Case in point last Sunday's SSCO concert. Sharing the program were two composers who are not only the very greatest Mexico has bequeathed to the world. These are two composers who--different as they are from each other - stand eye-to-eye with the United States' and Europe's most acclaimed composers; even rising head-and-shoulders above some of their better known contemporaries.
Revueltas and Catán, sitting at opposite ends of the 20th century, represent two very different facets of Mexico's musical soul. The veins of Revueltas' muse course hot with the lifeblood of Mexico's folklore and street vernacular. Often dismissed as a musical primitive, Revueltas' extensive writings and musical criticism display the mind of a man of profound erudition and culture who turned his back on European tradition not because he was incapable of working in traditional forms, but because his unique musical language had no use for musty traditions at odds with his searing vision. In his music beats - like in the work of his musical kindred soul Modest Mussorgsky - the voice of a people, long downtrodden, yearning to be heard. Revueltas, belonging to the first generation to come to maturity after the Mexican Revolution, was keenly aware of his musical raison d'être.
Catán's oeuvre, sitting astride the 20th and 21st centuries, represents altogether a different vein. In his music breathes the romantic languorousness and open-hearted gregariousness of the Latin American temperament. Throughout this lissomely melodic music is stamped not only the imprint of Catán's classical forebears, especially that of Puccini, but also the honeyed romantic ballads and boléros of Agustín Lara, Gonzalo Curiel, and their like. Catán's musical voice is also one that reflects his time and place, where the old nationalist ethos has given way to a new musical that seeks to be a citizen of the world.

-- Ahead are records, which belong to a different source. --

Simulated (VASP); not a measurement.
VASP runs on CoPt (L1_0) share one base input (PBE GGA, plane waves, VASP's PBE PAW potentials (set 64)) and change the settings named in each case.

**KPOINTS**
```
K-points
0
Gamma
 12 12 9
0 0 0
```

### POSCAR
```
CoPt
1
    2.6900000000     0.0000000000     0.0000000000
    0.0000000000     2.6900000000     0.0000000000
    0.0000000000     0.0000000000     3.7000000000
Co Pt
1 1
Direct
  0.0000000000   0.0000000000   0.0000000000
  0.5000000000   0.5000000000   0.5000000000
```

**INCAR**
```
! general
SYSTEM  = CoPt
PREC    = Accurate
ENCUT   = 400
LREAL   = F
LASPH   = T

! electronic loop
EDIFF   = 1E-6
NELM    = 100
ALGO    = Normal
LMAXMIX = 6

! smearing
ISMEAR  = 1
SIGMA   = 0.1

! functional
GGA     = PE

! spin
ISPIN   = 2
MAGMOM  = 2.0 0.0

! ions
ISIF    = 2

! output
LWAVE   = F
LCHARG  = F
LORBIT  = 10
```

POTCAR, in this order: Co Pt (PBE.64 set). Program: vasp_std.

Daniel Catán's music opened up the first half of the program beginning with the wistful overture to the Mexican telenovela, El Vuelo del Aguila (The Eagle's Flight), a historical drama surveying the rise and fall of Mexican military hero and president Porfirio Díaz. The nostalgic waltz melody that serves as the overture's principal theme vividly resounded with the echoes of Mexico's "Porfiriato" era, which spanned the close of the 19th century and the beginning of the 20th century and came to an end with Díaz's resignation and the start of the Mexican Revolution.
An intermezzo from Catán's final completed opera Il Postino followed. Its gentle melancholy was made all the more poignant in the wake of its composer's untimely passing. Featuring principal oboist Sarah Beck on the oboe d'amore, a mellower sounding cousin of the standard oboe, she effortlessly allowed Catán's voice to speak with an eloquently elegiac tone that left the audience utterly rapt in her wake. Beck's plangent tone was a wonder of hushed beauty.
But it was perhaps Catán's percussion concerto Caribbean Airs that best reflected the man's temperament. Subverting the notion that music for percussion is by nature loud and coarse, the concerto presented the percussion soloists (Jason Goodman, Bruce Carver, and Brad Dutz) with music of an eloquent and almost melodic quality. The dance-hall music popular in Latin America during the mid 20th century echoed eloquently. In fact, Caribbean Airs had a distinctly retrospective quality. Almost as if Catán was penning a bittersweet farewell to the popular idioms of his youth, now long supplanted by extraneous musical forms of dubious quality. It was a loving embrace of memory--and played warmly by the SCO and Maestra de León de Vega.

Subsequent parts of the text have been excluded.